The Renewable Energy Association (REA) is keen to see that the government’s Gas Strategy, which is due to be published later today, is not detrimental to the role of renewables.
Chancellor George Osborne is widely understood to be considering handing generous tax breaks for shale gas exploration as part of his strategy to use newly built gas-fired power stations to meet the energy generation gap which is predicted to occur before the end of the decade.
The REA and others in the industry are concerned that a large future role for gas will see the UK miss legally binding carbon reduction targets and push green energy generation into a minor role.
REA Chairman Martin Wright said: “The IEA and the World Bank are sounding the alarm that we need to transform our energy systems urgently to avoid a temperature rise of four degrees. It will be ironic if the Chancellor fires the starting gun on a second ‘dash for gas’ – controversially shale gas at that – even as his colleagues scrabble for progress in Doha.

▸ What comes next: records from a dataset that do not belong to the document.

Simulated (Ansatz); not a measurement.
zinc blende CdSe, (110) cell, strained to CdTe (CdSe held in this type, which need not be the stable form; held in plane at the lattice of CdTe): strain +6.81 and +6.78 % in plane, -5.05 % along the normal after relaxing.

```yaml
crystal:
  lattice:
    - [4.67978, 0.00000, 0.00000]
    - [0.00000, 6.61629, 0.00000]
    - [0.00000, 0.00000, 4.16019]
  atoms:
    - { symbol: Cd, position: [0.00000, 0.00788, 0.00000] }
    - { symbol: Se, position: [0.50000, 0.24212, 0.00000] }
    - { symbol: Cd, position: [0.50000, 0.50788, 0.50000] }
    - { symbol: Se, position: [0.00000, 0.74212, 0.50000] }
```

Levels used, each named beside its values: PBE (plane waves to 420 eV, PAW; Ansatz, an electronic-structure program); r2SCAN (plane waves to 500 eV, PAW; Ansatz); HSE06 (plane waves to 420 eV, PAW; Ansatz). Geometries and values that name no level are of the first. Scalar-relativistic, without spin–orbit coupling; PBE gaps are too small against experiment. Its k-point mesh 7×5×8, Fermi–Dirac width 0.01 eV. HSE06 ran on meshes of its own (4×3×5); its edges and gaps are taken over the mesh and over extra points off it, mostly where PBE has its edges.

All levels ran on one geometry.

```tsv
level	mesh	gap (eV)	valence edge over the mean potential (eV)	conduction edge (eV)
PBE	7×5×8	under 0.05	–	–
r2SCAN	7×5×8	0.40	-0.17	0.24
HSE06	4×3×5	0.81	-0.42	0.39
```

“There should be no question of a conflict between gas and renewables. Gas could complement the growth of renewables, but a massive expansion will jeopardize climate change objectives. It is significant that last week the Energy Bill was announced by DECC, whereas it is the Chancellor who is announcing the Gas Strategy. When taken with the failure to set a carbon reduction target in the Bill, and an Emissions Performance Standard for gas that fails to bite until 2045, it appears that central Government is prioritising fossil fuels over renewables.”
Last week a report by WWF and Greenpeace showed that an expansion of the offshore wind sector, as opposed to investing in gas fired electricity generating capacity, would create up to 70,000 jobs by 2030 and add £20bn to GDP. The country would also benefit from saving £8bn a year which is currently spent on importing gas.